Lee’s plan was audacious to the point of recklessness. Facing Pope (North) across the Rappahannock, Lee split his army in two, always a gamble, because either half could be destroyed alone, and sent half of it on one of the most famous marches of the war.
On August 25, Lee turned loose Major General Thomas J. “Stonewall” Jackson (South) with his wing of the army and a single instruction: get into Pope’s rear. Jackson set off on a wide, looping flank march around Pope’s right (the far end of his line, the unprotected side where an army least wants to be hit), swinging west and north through Thoroughfare Gap, a pass through the Bull Run Mountains. His men covered something on the order of 50 to 55 miles in roughly two days, on foot, in August, marching so hard and so fast that Jackson’s foot soldiers had long since earned the nickname “foot cavalry.” Pope had no idea where they had gone.

On August 26, Jackson’s wing came down out of the hills and struck the Orange & Alexandria Railroad at Bristoe Station, a few miles southwest of the prize. The railroad was Pope’s lifeline, the single rail line carrying his food, ammunition, and supplies up from the south. Jackson cut it. Then, before dawn on August 27, he took the prize itself: Manassas Junction, the great rail crossing where Pope had built a vast supply depot in his rear.
A Day of Wild Feasting
Jackson’s men were ravenous, having outmarched their own supply wagons, and what they found at Manassas Junction was a Union army’s entire larder: warehouses and rail cars stuffed with food, whiskey, boots, clothing, and ammunition, far more than hungry, half-shod Confederate veterans had seen in months. There followed what one account calls a day of wild feasting: lean men in rags gorging on lobster salad and corned beef, stuffing their pockets and packs, drinking what they could before Jackson had the whiskey casks poured out. Then, because they could not possibly carry it all away, they burned what was left, setting fire to the rest of the United States Army’s supplies and watching the depot go up in a column of smoke rising over Pope’s own rear.
For one day, the have-nots ate the haves’ dinner, and then torched the table.

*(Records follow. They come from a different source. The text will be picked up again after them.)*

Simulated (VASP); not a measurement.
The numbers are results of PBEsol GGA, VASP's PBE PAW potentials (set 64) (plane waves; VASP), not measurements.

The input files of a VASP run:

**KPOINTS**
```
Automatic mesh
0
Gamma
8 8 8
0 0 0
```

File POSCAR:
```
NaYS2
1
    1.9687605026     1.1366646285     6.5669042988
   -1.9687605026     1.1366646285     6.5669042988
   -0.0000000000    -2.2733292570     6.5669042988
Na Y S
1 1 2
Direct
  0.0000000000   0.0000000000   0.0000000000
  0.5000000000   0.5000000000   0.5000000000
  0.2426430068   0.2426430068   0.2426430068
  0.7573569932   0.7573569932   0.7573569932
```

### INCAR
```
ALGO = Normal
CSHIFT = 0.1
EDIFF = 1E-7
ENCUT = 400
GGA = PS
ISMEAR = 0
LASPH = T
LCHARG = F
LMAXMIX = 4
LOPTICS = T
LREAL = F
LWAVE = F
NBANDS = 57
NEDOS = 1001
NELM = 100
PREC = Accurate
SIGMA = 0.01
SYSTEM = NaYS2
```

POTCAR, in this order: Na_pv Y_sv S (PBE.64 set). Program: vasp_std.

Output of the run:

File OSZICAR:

This was the move that forced the entire battle. With his supply line cut and his depot in flames behind him, Pope had no choice: he abandoned his Rappahannock line and turned his whole army around to hunt down the raider who had gotten into his rear, exactly what Lee wanted. Jackson, his work done, slipped away from the burning junction on the night of August 27 to 28 and pulled his wing back onto a hidden defensive line behind the embankments of an unfinished railroad grade, an abandoned, never-completed rail line below a wooded rise called Stony Ridge. The cuts and fills of that half-built railroad made ready-dug earthworks, a fortification handed to Jackson for free. The ground he chose to make his stand on was the old First Manassas battlefield. He had marched fifty miles to fight on the same hills as the year before. Now his half of the army was alone, dug in, with Pope’s much larger force converging on it and Lee’s other half, Longstreet’s wing, still a day’s march away beyond Thoroughfare Gap. The whole campaign hung on a race: if Pope found Jackson before that second wing arrived, he could crush him.